I see. Yes, it does have 1920x1200 actual dots.

nm
22nd January 2007, 21:46
At work I have a 1600x1200 LCD, which means the picture will get downsized to fit in the 1600px width (and that the whole purpose of HD is rendered useless in my case).
You could also play the video without resizing so that 160 pixels get cropped from left and right sides. Probably not the best option for the cinematic experience, but good enough for quality comparisons. At least when used that way, I wouldn't say the display renders HD useless.

Jay Bee
22nd January 2007, 23:30
Well, my views have not really changed:

- The noise in the film original creates a false impression of detail. The encodes mostly lose noise, not real detail. But they do lose some real detail.

- x264 is not ideal if you want to retain grain. I don't like grain, if I were encoding this stuff for myself I'd denoise and sharpen it. But some people like grain, and x264+DVD9 will not serve them so well.

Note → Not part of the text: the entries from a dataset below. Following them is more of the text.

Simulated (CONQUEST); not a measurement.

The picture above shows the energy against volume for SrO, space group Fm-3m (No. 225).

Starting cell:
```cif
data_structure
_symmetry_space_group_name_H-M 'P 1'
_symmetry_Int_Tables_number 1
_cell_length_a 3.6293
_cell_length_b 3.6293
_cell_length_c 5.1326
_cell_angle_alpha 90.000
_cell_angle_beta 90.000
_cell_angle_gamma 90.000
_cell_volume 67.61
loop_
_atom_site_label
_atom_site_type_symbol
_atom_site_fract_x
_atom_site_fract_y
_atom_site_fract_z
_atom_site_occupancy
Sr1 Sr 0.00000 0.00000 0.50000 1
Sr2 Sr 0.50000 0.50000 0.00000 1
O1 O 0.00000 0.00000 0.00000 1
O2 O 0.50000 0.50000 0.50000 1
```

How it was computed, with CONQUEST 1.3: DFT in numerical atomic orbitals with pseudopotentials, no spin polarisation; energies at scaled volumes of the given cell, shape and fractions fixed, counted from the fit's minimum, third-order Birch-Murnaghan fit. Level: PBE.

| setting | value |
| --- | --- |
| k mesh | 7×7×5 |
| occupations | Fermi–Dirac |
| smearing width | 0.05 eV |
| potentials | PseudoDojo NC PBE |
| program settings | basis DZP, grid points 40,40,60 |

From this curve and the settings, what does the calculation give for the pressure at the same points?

- It would be interesting to see what VC-1 does with grain on this material. Ditto grain retention tools for h264.

- Absent grain, the DVD9 movie encodes are very good. You have to take still frames and do direct A/B to find fault. They're good enough for the vast majority of the market, but people who own ten thousand dollar projectors with thousand dollar lamps would get some advantage from bigger files.

- I would rather have DVD9 encodes than pay 500 pounds for a Blu-Ray drive. My DVD-RW drive cost less than the average Blu-Ray disc. If the drives come down to fifty pounds, maybe the quality gain is worth the money.

- Sports are different. High motion 720p/60 is a solid justification for big discs. But I don't buy any sports stuff.

In other words... it depends what you're after.

Yeah, good summary. It really depends on which factors you take into account. When comparing the price difference between DVD and DVD-HD/BR hardware then of course the above seen differences in quality aren't worth it. We'll just have to wait and see how long it takes for prices to drop.

Sharktooth
23rd January 2007, 05:11
The most important fact is probably a triple layer HD-DVD (51Gb) would be still cheaper than a dual layer Blu-Ray (50Gb) offering almost the same space...
However the quality difference (using modern standards) between actual Blu-Ray and HD-DVD at those bitrates is negligible.

Soulhunter
23rd January 2007, 13:22
Why? Hmm... Recording HDTV? Must be realtime [no 2pass, probably not so complex coding... So you need much higher bitrate to get artifact-free results]. Storing Data? Nice alternative to tapes which have a higher capacity but no direct data access like you have on a disc... And its much easier to make the ppl buy BluRay burners and blanks if its a format which is used anyway as it replaces the DVD, no? So corps can sell new stuff? Nah, for h.264 on DVD9s youd need a new player as well... To flood us with DRM shit? Nah, they could do the same with h.264 on DVD9s!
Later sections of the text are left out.